Statement by Alan Greenspan, Chairman, Board of Governors of the Federal Reserve System, before the Committee on Small Business, U.S. House of Representatives, March 25, 1993.
Given the importance of small businesses to the economy and the clear dependence of such firms on banks, the decline in overall business loans in the 1990s underlines the importance of understanding the difficulties of bank credit availability. Even more important, it emphasizes the need to continue to do whatever is possible to remove those sources of restriction that do not imperil the safety and soundness of the banking system.
Assessing the true nature of small business bank credit availability is especially complicated, in part because it seems clear that a substantial share of the decline in the 1990s of total business loans at banks reflects significant balance sheet restructuring by large firms. Many larger businesses have taken advantage of the decline in interest rates and the increase in stock prices to refinance their bank loans.

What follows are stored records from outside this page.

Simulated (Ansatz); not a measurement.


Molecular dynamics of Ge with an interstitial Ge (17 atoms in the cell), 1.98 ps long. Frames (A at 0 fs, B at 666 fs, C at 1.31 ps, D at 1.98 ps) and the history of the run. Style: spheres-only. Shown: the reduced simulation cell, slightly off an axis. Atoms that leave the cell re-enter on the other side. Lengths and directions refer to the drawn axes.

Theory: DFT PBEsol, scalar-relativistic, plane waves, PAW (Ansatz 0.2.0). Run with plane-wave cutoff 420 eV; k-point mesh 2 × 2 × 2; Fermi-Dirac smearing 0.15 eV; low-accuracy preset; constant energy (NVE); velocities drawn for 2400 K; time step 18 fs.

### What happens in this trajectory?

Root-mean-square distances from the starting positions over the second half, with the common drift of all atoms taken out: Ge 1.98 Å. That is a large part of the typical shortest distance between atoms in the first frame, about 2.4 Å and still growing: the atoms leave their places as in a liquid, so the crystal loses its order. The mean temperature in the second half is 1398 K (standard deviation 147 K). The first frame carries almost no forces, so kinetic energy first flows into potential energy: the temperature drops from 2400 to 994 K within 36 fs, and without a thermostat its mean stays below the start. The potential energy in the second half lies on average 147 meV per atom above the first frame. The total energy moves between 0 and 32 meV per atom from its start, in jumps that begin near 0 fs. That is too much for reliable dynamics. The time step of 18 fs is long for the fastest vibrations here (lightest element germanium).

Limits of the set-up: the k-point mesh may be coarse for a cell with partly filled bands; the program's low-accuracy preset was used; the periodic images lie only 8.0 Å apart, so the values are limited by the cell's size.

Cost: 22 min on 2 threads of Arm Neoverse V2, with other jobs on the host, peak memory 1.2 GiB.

The declines in business loans associated with balance sheet restructuring by the larger firms were superimposed on a secular downtrend in business credit flows by banks to large firms that have been increasingly relying on nonbank finance. And overlaying the interest rate- and stock market-induced repayment of bank loans by large firms, and their secular shift to nonbank credit, has been a normal cyclical decline in the demand for credit during the recession and modest recovery.
However, I do not believe that cycles, trends, and refinancing are the sole explanations for the decline in business loans. There has been a substantial tightening of lending terms and standards, and it has affected small businesses. This tightening of terms and standards has been clear in our periodic surveys of senior loan officers at large banks since the start of the decade, although this aspect of loan pricing seems to have stabilized in 1992. Evidence from the National Federation of Independent Business is also suggestive. For example, owners of the larger small businesses report greater difficulty obtaining credit than three years ago. The period of credit stringency appears to have lasted longer than in other recent downturns. And, small business credit problems have been very intense in some regions of the United States. Clearly, New England has borne a disproportionately large burden.
The sources of tighter credit availability are not hard to find. A significant part of our current problems reflects a too-expansive credit policy throughout most of the 1980s. Large numbers of lenders mistakenly perceived that financing real estate was very profitable, and virtually risk-free because of the near certainty of continued real estate inflation. But inflation in real estate not only ended; it was in many cases reversed, exposing the lax underwriting standards that had evolved.
The resulting acceleration of nonperforming loans, and associated reserving and write-offs, not only cut sharply into capital--causing many banks to fail and others to be greatly weakened--but also shook the confidence of lending officers and management. Indeed, despite the low rate of failures of depository institutions so far in 1993, we should not forget that the past several years have seen many more failures of depository institutions than all the other years since World War II combined. The almost inevitable result of these traumatic experiences has been that bank lending policies have gone through a period of exaggeratedly high underwriting standards--the same error as in the 1980s but in the opposite direction. Although there appears to have been no further tightening in recent months, the effect on banks of excess optimism in real estate in the 1980s is not, I am afraid, as yet behind us.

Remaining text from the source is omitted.